The view from my covered back deck is lovely: a reasonably-sized treed lot in a quiet neighborhood northwest of Austin, Texas where we moved about a year ago to retire. The overhead fan tempers the 87-degree heat. Being outside in nature increases my ability to whack through the bramble bush in my head and allows me to do a brain dump onto the pages of my journal.
What I found myself writing about was the guilt and fear I’m feeling, calling it out by name, admitting to being overwhelmed and scared about so many things. I made an exhaustive list of the pressures, self-induced or otherwise, that were weighing me down. When I reached the commitment identified as “She Writes Press publishing tasks” I seized up.
“I’m terrified,” I wrote.
I began exploring why finishing my manuscript edits and rewrites and associated publishing commitments would cause me to freeze. “What’s up with the terror?” I asked. Well, I replied, it’s totally unknown. It feels huge and foreboding. I feel stupid, inept, and incapable, scared I won’t be able to figure it out. All the feelings I had when, fifteen long years ago, I took a weekend intensive scuba-diving class.
I’m sitting here shaking my head as the memories surround me. After several hours in a classroom setting the first night, I had to ask myself why I was taking the class. Friend Mary, who had encouraged me, said scuba diving was practically a religious experience. I would love it. But why I really signed on was for my new husband, an experienced diver who apparently found God under water. Except, in the class, the instructor was very clear that under no circumstances should one learn scuba diving to make someone else happy. Crap. I pretended I wanted to learn. The truth was, I wanted to please.
The next day, what a disaster. A young, foolish student teacher made me swim eight laps rather than the standard four others were expected to finish, all because I wore fins I thought I was supposed to wear rather than go non-finned. Eight full laps later I was exhausted. The training went from bad to worse. We were in a pool, for God’s sake. How bad could it be? Under water, the deeper we went, the greater my panic. And my vertigo-based ear issue kicked in. The head instructor came to my rescue and stayed with me. She held my hand, helped slow my breathing down, and brought tears to my eyes—which is sort of hard to deal with wearing a mask.

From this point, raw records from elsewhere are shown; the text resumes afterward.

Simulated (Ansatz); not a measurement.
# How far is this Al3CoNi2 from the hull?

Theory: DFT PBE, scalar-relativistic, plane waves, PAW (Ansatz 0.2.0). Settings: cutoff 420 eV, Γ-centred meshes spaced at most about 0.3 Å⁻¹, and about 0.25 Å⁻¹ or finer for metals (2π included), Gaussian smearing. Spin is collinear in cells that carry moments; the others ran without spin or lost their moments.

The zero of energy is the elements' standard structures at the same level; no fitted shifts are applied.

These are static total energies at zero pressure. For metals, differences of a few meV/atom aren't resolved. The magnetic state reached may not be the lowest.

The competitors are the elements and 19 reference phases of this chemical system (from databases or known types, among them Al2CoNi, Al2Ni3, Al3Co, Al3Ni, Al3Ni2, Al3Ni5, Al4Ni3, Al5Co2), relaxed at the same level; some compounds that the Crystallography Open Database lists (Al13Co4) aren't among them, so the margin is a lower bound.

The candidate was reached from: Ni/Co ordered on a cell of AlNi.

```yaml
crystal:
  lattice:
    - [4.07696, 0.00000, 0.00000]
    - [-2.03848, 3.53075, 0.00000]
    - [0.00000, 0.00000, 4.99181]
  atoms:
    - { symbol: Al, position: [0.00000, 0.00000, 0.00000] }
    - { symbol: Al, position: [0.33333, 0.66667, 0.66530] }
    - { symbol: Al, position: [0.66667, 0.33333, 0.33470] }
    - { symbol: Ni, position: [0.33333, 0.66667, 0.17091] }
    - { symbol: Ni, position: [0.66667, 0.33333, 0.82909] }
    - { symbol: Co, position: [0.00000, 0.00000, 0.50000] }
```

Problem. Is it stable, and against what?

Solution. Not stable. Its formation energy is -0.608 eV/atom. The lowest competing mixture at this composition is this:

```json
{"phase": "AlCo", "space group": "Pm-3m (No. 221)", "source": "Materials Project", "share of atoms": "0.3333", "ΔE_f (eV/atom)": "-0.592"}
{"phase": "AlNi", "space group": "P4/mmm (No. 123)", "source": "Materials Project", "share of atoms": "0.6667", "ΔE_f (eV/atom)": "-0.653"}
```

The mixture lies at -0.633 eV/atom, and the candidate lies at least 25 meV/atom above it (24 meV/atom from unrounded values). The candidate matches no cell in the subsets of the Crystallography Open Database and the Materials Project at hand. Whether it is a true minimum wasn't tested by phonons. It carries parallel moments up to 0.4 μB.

“Scuba diving isn’t for everyone, Jeanne,” she said once we were out of the pool. I sobbed that night as my husband held me and assured me it was okay. I could stick with snorkeling. I skipped dinner, went to bed, and cried myself to sleep feeling like a failure.
I’m trying to figure out the moral of this story. I did have a teensy-weensy aha moment just now as I wrote about the handholding the head instructor provided. I guess that’s the better path rather than quitting in this case; I love writing. I’ll take one step at a time, several deep breaths, look for some handholding, and move into this whole publishing thing.
Besides, in addition to loving writing, I love dinner and skipping it isn’t an option.